Rayan Ait-Nouri scored a dramatic stoppage-time winner as Wolves came from behind to win at fellow strugglers Everton and move off the bottom of the Premier League.
In manager Julen Lopetegui’s first league match in charge of the club, Wolves had fallen behind early when Yerry Mina glanced Dwight McNeil’s near-post corner into the net.
However, they levelled midway through the first period from a well-worked corner routine with Daniel Podence calmly sliding the ball past home goalkeeper Jordan Pickford from Joao Moutinho’s lobbed pass to the back post.
It was no more than the visitors deserved in an entertaining encounter but one in which the attacking shortcomings of both sides came into focus.
Idrissa Gueye’s incisive pass to Anthony Gordon should have allowed the hosts to regain the lead but the Everton winger was superbly denied by Wolves goalkeeper Jose Sa, while Neal Maupay twice failed to capitalise from promising positions.
It was far from one-way traffic though, Wolves forward Diego Costa was unable to get enough power on a diving header to beat Pickford, who also repelled Hugo Bueno’s placed effort after the break.
And while Everton saw Ben Godfrey’s late effort hacked to safety by Ruben Neves, Wolves went up the other end in the 95th minute to claim a valuable victory, with Ait-Nouri turning the ball past Pickford from Adama Traore’s cross.
The win took Wolves up to 18th, a place below Everton who has now lost their past four games.
In recent times there has been a distinctly familiar and frustrating feeling among Everton supporters unhappy with a lack of progress on the pitch.
And the sight of a manager under pressure is one that appears to be playing on a loop at Goodison Park, with this defeat met by a chorus of boos.
Frank Lampard’s team have now won just one of their past eight top-flight matches and despite temporarily lifting the gloom by establishing an early advantage they never looked fully in control.

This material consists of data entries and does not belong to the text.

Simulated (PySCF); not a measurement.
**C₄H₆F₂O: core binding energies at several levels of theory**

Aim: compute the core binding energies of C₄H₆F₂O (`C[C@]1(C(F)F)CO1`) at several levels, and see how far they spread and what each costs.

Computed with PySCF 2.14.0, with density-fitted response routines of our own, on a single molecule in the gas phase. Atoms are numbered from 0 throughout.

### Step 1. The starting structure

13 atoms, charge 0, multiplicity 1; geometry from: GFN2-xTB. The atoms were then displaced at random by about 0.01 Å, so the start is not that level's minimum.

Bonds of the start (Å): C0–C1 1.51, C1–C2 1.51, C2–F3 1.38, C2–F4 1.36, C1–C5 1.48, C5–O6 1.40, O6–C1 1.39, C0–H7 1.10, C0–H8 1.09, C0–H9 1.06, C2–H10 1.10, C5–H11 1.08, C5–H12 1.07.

In fact, both prior to and after Mina’s header, it was Wolves that looked the more capable and fluent side in possession.
There was a certain element of inevitability about the way things unfolded, with Everton, who have the second-worst record in front of goal at home in the Premier League, failing to make the most of their chances and then succumbing to a late Wolves counter-attack.